Hedging Issues

Can someone explain the differences between basis risk and cross hedging. Specifically, it seems that both are a result of a mismatch between the forward contract and the underlying being hedged. Am I missing something?

cross hedging is when you hedge a asset when a similar asset because you cannot buy/sell the first asset (eg: cross hedge cad$/us$ with cad/chy and chy/us). basis risk is when the spot - futures is not the same as when the futures were entered and when you lift the futures. this is a risk as you could lose money on the futures.

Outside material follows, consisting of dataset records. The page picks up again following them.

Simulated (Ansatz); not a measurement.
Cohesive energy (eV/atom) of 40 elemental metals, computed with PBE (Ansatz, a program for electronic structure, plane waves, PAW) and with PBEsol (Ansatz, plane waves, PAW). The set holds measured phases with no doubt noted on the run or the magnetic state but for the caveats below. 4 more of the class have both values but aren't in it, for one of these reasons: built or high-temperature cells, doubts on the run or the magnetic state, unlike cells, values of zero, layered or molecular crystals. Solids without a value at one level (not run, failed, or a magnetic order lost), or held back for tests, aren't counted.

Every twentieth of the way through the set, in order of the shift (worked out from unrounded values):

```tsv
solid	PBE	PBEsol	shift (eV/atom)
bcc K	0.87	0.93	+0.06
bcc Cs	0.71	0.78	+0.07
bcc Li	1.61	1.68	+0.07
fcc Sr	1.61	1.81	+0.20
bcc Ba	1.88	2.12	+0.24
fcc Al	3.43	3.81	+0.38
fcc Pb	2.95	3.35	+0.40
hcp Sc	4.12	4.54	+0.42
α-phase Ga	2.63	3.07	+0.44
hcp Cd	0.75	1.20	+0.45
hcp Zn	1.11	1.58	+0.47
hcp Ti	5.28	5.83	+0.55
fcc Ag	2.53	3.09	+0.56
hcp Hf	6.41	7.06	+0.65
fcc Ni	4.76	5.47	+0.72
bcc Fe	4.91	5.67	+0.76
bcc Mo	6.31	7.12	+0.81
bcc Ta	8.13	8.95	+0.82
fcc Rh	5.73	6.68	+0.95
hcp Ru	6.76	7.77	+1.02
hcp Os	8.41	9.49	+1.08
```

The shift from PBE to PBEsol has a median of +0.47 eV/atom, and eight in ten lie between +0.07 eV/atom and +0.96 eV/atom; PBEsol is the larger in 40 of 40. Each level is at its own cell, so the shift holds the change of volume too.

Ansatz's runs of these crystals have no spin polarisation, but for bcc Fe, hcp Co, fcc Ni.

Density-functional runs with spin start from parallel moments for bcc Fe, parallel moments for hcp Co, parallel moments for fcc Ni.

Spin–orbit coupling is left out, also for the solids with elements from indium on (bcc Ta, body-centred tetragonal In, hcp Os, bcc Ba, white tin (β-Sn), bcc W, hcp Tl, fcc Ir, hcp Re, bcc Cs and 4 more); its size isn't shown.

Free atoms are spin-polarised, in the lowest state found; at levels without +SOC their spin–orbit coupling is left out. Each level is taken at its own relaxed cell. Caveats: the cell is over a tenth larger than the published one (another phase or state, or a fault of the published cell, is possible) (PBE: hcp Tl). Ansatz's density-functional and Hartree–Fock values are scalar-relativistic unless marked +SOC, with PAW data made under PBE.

And I would add that bill’s is just an example of basis risk and that basis risk is the risk that results from divergence of the hedging security from the hedged security. Cross-hedging is one way to make that really likely, but it happens despite your best efforts.

Thanks Joey, makes sense.

In the Stalla materials on CD, David Hetherington said that Joey’s definition of basis risk is the general understanding of “basis risk” by day-to-day practitioners. He said, however, for purposes of scoring points on CFAI’s exam, basis risk is only the risk that that [(spot price of the future’s underlying - futures price) <> 0] when you remove the hedge. Basically, according to CFAI’s material, the only way you can eliminate this risk is by removing the hedge at expiration (though I’m sure Joey can mention reasons why this might not be true, even if you hold to expiration). Anyway, I’m going to double-check that section (later), just to make sure.

" basis risk is only the risk that that [(spot price of the future’s underlying - futures price) <> 0] when you remove the hedge" is not really the goal. You want delta spot = delta futures.